Penone has been commissioned to create a New
Work for Documenta in Kassel, Deutschland.
His visual ingenuity will also be seen next year
down in Madison Square Park!
•Filming Villa Diodati During On Stage
Action at the York Theatre…
Villa Deodati--A Chamber Operawas performed only twice at the York
Theatre. These performances were recorded by Bank Street
Films.
A Summer Rental, the Villa Deodati--sited
above the Shores of Lake Geneva--is remembered mainly
because of that summer in which its Occupants were the
Club Footed George Gordon, Lord Byron; his Mistress,
Claire; Percy Shelley, & his young Wife,
Mary Shelley.
Even that Cast of Characters would not be
so memorable were it not for the fact that Mary used the Rainy
Weather to write her Masterpiece: Frankenstein.
The Problem with this Chamber Opera is that
it does not have a Clear Narrative Arc. What is actually
going on? Why should we, in the Audience, care?
Unfortunately--even though they are now known to
Literary History--in this re enactment, neither Shelley
nor Lord Byron is especially Charismatic…
Maybe it's all that incessant Rain?
Some of the Songs are charming. Others seemed
unnecessary to Advancing the Plot, such as it was; Revealing
Character, or Establishing Mood.
Setting three Poems by Byron, three by Shelley,
& one by Alfred, Lord Tennyson--who was not included
in this Summer Retreat--was not especially productive.
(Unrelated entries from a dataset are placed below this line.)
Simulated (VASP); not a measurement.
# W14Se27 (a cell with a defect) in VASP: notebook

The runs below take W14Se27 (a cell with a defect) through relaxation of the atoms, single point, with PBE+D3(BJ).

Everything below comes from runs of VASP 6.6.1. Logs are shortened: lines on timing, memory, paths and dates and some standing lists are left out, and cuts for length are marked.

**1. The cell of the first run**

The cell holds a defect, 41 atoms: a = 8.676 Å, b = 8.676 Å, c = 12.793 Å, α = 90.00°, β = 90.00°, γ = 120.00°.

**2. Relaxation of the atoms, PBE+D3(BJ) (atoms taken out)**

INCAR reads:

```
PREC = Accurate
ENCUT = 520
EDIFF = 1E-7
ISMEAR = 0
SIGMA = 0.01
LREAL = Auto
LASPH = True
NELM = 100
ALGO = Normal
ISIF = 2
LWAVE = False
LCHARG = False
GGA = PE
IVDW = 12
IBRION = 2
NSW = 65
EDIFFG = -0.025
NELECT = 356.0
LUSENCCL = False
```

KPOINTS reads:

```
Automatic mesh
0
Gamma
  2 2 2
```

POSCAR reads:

But Byron's We'll Go No More a' Roving seemed
entirely out of key here…
The young Mary Shelley seemed to be writing Frankenstein
with a long Black Ostrich Feather Quill Pen.
Was this a Production Flourish, where a simple
Goose Quill Pen would have done?
Percy Shelley died--as, in fact, he did--but then
he got up & sang again…
•Going Down To Sidcup To Get Me Papers: Pinter's
The Caretaker at BAM.
Years & Years Ago, the new & unknown playwright,
Harold Pinter, bowed on Broadway with The Caretaker.
It was notably chiefly for the presence of Donald
Pleasance as Davies, the Titular Caretaker.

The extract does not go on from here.